Petitioner's conclusory allegations are insufficient to state a colorable "escape hatch" challenge. A claim of legal innocence, such as petitioner makes here, does not equate with a claim of actual innocence. "'[A]ctual innocence' means factual innocence, not mere legal insufficiency.'" Bousley v. United States, 523 U.S. 614, 623-24 (1998) (citing Sawyer v. Whitley, 505 U.S. 333, 339 (1992)); Smith v. Murray, 477 U.S. 527, 537 (1986) ("the miscarriage of justice exception is concerned with actual as compared to legal innocence..."). Furthermore, petitioner has been provided with an unobstructed procedural shot at presenting his claim. He simply failed to persuade the sentencing court that it was meritorious. That does not render his § 2255 remedy inadequate or ineffective to test the legality of his conviction. Accordingly, this court lacks jurisdiction to consider petitioner's § 2241 petition. The court will therefore dismiss it without prejudice.

IV. Discretion to Transfer the Petition

The United States District Court for the District of Wyoming, as sentencing court, has jurisdiction to hear any § 2255 motion brought by petitioner. However, the interests of justice would not be served by transferring this action to that court in this case. See 28 U.S.C. § 1631; see also Hernandez, 204 F.3d 865, n.6 (28 U.S.C. § 1631 allows transfer of § 2255 motion to cure want of jurisdiction). As noted above, petitioner has already filed a § 2255 petition in the district court for the District of Wyoming, which that court denied in 2013. The District of Wyoming would accordingly lack jurisdiction to entertain this application because petitioner would first be required to obtain authorization from the Court of Appeals for the Ninth Circuit to file a "second or successive" § 2255 motion. See 28 U.S.C. § 2255(h); see also, e.g., Wentzell v. Neven, 674 F.3d 1124, 1126 (9th Cir. 2012) ("A petitioner must obtain leave from the Court of Appeals in order to file a 'second or successive' habeas petition with the district court."). Therefore, the court will not exercise its discretion to transfer the § 2241 petition in this case.

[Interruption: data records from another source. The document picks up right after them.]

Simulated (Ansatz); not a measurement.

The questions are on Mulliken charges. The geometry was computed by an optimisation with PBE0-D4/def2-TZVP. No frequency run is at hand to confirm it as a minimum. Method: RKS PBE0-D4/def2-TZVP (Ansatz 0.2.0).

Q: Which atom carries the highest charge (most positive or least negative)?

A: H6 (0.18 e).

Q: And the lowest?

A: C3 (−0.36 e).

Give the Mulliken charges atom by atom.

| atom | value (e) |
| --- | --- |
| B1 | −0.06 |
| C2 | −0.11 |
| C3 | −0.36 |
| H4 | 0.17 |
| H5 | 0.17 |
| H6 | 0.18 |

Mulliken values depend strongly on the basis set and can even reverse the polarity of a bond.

V. Certificate Of Appealability

Pursuant to Rule 11 of the Rules Governing Section 2254 Cases in the United States District Courts, "[t]he district court must issue or a deny a certificate of appealability when it enters a final order adverse to the applicant." Rule 11, 28 U.S.C. foll. § 2254. Even though the present petition is styled a § 2241 petition, it still requires a certificate of appealability in order to advance to the Ninth Circuit Court of Appeal because it is merely a disguised § 2255 motion. See Porter v. Adams, 244 F.3d 1006, 1006-07 (9th Cir. 2001) (finding that where "it is apparent from the face" of the § 2241 petition that the petitioner "raises previously unsuccessful claims attacking only the legality of his conviction and not the execution of his sentence," the petitioner is required to obtain a COA in order to appeal).

Where, as here, the petition was dismissed on procedural grounds, a certificate of appealability "should issue if the prisoner can show: (1) 'that jurists of reason would find it debatable whether the district court was correct in its procedural ruling'; and (2) 'that jurists of reason would find it debatable whether the petition states a valid claim of the denial of a constitutional right.'" Morris v. Woodford, 229 F.3d 775, 780 (9th Cir. 2000) (quoting Slack v. McDaniel, 529 U.S. 473, 484 (2000)). The court must either issue a certificate of appealability indicating which issues satisfy the required showing or must state the reasons why such a certificate should not issue. Fed. R. App. P. 22(b). For the reasons set forth herein, petitioner has not made a substantial showing that jurists of reason would find this court's procedural ruling debatable. Therefore, no certificate of appealability will issue.

Accordingly, IT IS HEREBY ORDERED that:

1. The petition for writ of habeas corpus (ECF No. 1) is dismissed without prejudice;
2. This court declines to issue the certificate of appealability referenced in 28 U.S.C. § 2253.

__________

ALLISON CLAIRE

UNITED STATES MAGISTRATE JUDGE


Summaries of

Glaria-Ramirez v. Babcock

UNITED STATES DISTRICT COURT FOR THE EASTERN DISTRICT OF CALIFORNIA
May 20, 2014
No. 2:14-cv-00648-AC-P (E.D. Cal. May. 20, 2014)
Case details for

Glaria-Ramirez v. Babcock

Case Details

Full title:JUAN MANUEL GLARIA-RAMIREZ, Petitioner, v. MICHAEL BABCOCK, Respondent.

Court:UNITED STATES DISTRICT COURT FOR THE EASTERN DISTRICT OF CALIFORNIA

Date published: May 20, 2014

Citations

No. 2:14-cv-00648-AC-P (E.D. Cal. May. 20, 2014)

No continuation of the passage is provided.